To plug a $2.3 billion deficit caused by overspending, Gov. Rendell has proposed closing the Scotland School for Veterans’ Children. Although the $13 million in state funds the school received this year will not come close to resolving the current budget shortfall, its closing is merited for economic and educational reasons.
The Scotland School is the last public school of its kind in the country with a mission to serve military veterans’ descendants. Today, only 35 of the school’s nearly 300 students have active-duty parents. The Scotland School has largely become a haven for students seeking to escape the troubled Philadelphia School District. Seventy percent of the school’s students reside in the City of Brotherly Love, where the dropout rate is 37%.
It is understandable why the parents of these children oppose Gov. Rendell’s proposal. They care too much about their children to put them back into a system that will likely fail them. However, this says more about the failure of Philadelphia’s public schools than about the merits of maintaining an expensive boarding school for a few hundred children.
Scotland School parents are fortunate to be able to exercise an educational choice for their children, which most parents in Pennsylvania are denied—but at $45,000 per student, per year, it is financially unsustainable. However, the answer is not to force these children back into poor-performing schools, but to give their parents and parents across Pennsylvania what they deserve—more educational options for their children.
Today, because of Pennsylvania’s charter school law and Educational Improvement Tax Credit (EITC) program, children have more educational options than they did 10 years ago—but there are still not enough. Most charter schools in Philadelphia can’t meet the increased demand from parents because of various political barriers. State laws and opposition from labor unions have also hindered development of additional educational alternatives for children.
However, if Gov. Rendell is genuinely interested in giving Scotland School children better educational opportunities at a lower cost to taxpayers, here are a few ideas he should pursue:
1. Establish a residential charter school to serve Scotland students. A Scotland-type boarding charter school could continue serving the majority of Scotland’s current students at a fraction of the cost to taxpayers, while also providing even more parents with educational choices for their children. Models of such lower-cost schools exist across the country. Changing the Pennsylvania charter school law to permit such options would be one solution.
2. Establish charter schools for children of military families. These schools are usually formed on or near military bases, but public schools with large military student populations also make ideal candidates. This complements the Philadelphia School District’s new “Imagine 2014” plan, which would transform the lowest performing schools in the district into charter schools. Some military charter schools accept all students on an equal basis, while others give priority to the dependants of active-duty personnel.
3. Expand Pennsylvania’s EITC scholarship program. Scholarships would transfer a portion of the budgetary burden from the state to the private sector. The EITC allows businesses to take a tax credit for their contributions to scholarships for students. The credit is currently capped at $45 million for K-12 scholarship, and $8 million for pre-K scholarships. At a minimum, Pennsylvania’s EITC could be expanded to allocate funds specifically for the dependants of Pennsylvania’s active-duty citizens.
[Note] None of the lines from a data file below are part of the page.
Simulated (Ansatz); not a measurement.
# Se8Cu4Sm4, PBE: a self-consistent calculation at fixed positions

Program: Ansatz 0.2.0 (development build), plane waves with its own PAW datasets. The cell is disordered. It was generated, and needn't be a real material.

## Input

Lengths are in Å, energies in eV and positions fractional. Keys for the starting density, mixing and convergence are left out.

4. Create a state-funded scholarship program. Instead of directly funding institutions or school districts, Pennsylvania should fund students, allowing parents to choose the best school for their children. Scholarship programs typically cost a fraction of the per-pupil cost of traditional public schools, and would produce significant savings over the current costs of the Scotland School.
The concerns and personal interests expressed by Scotland parents, employees, and others are understandable. Gov. Rendell’s proposal to close the Scotland School makes both economic and educational sense—but only if he gives Scotland School families the means to send their children to another school of their choice. Doing so will provide a more affordable and higher-quality education for these and more students.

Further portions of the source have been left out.